If you give me some feedback on this I can edit it because it doesn't do exactly what you asked but it is the jist. I'll edit with a technical explanation of what has to be changed to meet your exact example.

package main

import "fmt"

func main() {
	words := []Word{
      		{text: "cat", synonyms: []string{"feline", "kitten", "mouser"}},
      		{text: "kitten", synonyms: []string{"kitty", "kit"}} ,
      		{text: "kit", synonyms: []string{"pack", "bag", "gear"}},
      		{text: "computer", synonyms: []string{"electronics", "PC", "abacus"}},
   	}
	
	fmt.Println(areWordsRelated(words, words[0], words[2]))
    fmt.Println(areWordsRelated(words, words[0], words[3]))
}

type Word struct{
     text     string
     synonyms []string
}

func areWordsRelated(words []Word, word1, word2 Word) bool {
	for _, elem := range word1.synonyms{
		if elem == word2.text{
			return true
		} else {
			for _, word := range words {
				if word.text == elem {
					if (areWordsRelated(words, word, word2)) {
						return true
					}
				}
			}
		}
	}
	return false
}

EDIT: This doesn't do quite what you asked because it doesn't make the connection between "pack" and "cat" as pack is not represented by an actual word object and I defined the method to receive word2 as an object (just working off your example). I could instead make that a string so it can check for "pack" in the synonyms array of "kit" before returning but the idea is the same none the less... Here's a high level explanation of the algorithm.

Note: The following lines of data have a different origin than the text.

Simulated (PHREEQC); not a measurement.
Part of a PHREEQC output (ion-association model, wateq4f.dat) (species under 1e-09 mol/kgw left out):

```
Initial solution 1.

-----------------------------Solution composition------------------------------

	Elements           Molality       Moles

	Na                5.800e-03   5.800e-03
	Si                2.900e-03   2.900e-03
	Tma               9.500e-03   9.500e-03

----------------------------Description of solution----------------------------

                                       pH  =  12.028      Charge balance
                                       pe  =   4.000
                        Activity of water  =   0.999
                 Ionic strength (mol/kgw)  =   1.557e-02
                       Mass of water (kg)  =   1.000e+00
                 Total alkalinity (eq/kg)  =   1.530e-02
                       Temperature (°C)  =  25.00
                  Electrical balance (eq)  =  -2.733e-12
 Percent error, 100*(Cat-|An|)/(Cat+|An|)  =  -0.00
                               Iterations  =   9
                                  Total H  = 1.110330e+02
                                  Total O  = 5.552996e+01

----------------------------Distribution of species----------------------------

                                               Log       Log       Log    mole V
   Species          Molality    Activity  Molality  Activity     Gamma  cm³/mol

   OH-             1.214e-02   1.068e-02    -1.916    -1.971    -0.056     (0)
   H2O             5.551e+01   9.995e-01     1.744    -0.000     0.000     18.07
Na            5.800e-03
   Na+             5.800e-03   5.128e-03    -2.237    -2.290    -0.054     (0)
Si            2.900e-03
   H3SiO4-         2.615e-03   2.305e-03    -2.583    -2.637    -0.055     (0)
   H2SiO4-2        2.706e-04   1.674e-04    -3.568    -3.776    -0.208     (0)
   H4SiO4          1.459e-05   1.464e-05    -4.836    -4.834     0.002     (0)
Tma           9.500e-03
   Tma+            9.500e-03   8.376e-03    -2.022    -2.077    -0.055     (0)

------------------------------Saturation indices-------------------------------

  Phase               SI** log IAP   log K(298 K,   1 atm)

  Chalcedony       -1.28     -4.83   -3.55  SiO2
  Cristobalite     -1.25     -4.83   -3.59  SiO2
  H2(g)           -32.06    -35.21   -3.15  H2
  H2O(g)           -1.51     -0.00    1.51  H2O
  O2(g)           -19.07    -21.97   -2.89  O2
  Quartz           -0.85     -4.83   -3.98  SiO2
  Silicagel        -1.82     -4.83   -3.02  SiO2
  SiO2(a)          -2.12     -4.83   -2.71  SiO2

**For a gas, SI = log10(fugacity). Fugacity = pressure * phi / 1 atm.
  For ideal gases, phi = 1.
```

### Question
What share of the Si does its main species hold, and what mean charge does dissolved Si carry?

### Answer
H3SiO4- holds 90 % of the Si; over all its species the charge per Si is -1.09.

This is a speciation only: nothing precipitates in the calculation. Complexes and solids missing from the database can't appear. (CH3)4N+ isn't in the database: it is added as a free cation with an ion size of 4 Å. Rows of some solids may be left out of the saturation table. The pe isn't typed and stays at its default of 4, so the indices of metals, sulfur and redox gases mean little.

Iterate the synonyms, if it isn't a match, find that Word object back in the original collection and call myself with it as the first argument. This will recursively exhaust every path until it finds a match, or there are none left in which case you're outside the loop returning false. The code above runs in go playground and correctly returns true\nfalse. Notice that the recursive call is made within an if to protect from returning false prematurely (also a performance enhancement because we return as soon as true is found rather than continue to recurse the paths).

https://play.golang.org/p/gCeY0SthU1

First of all it is not clear how do you define relationship here. If your
"cat" has synonyms: ["feline", "kitten", "mouser"], does that mean that "mouser" has a synonym "cat".

Based on my understanding the answer is no. So here is a solution in python:

G = {
	"cat": ["feline", "kitten", "mouser"],
	"kitten": ["kitty", "kit"],
	"kit": ["pack", "bag", "gear"],
	"computer": ["electronics", "PC", "abacus"]
}

def areWordsRelated(G, w1, w2):
	if w1 == w2:
		return True

	frontier = [w1]
	checked = set()
	while len(frontier):
		el = frontier.pop()
		if el in G:
			neighbors = G[el]
			for i in neighbors:
				if i == w2:
					return True
				if i not in checked:
					frontier.append(i)
					checked.add(i)

	return False

areWordsRelated(G, "cat", "pack") #true
areWordsRelated(G, "cat", "computer") #false

So what are we doing here? At first you have your graph, which is just dictionary (map in go) which shows your relationship (I basically took your slice).

Our algorithm grows like a mold, maintaining a set of checked elements and a current frontier. If frontier is empty (nothing to explore, then the elements are not connected). We extract one element at a time from a frontier and check all the neighbors. If any of them is the element we are looking for - then there is a connection. Otherwise check if we already have seen such element (and if not than add it to the frontier and to the set of checked).

Notice that if your relationship works in a slightly different way, all you need is to modify a graph.

One last word, if you are looking for a normal way to find synonyms take a look at word to vector algorithm and a nice implementation in python. This will allow you to find really complicated relationship even between words like finding that California and Golden Gate are related even without having this relationship specified.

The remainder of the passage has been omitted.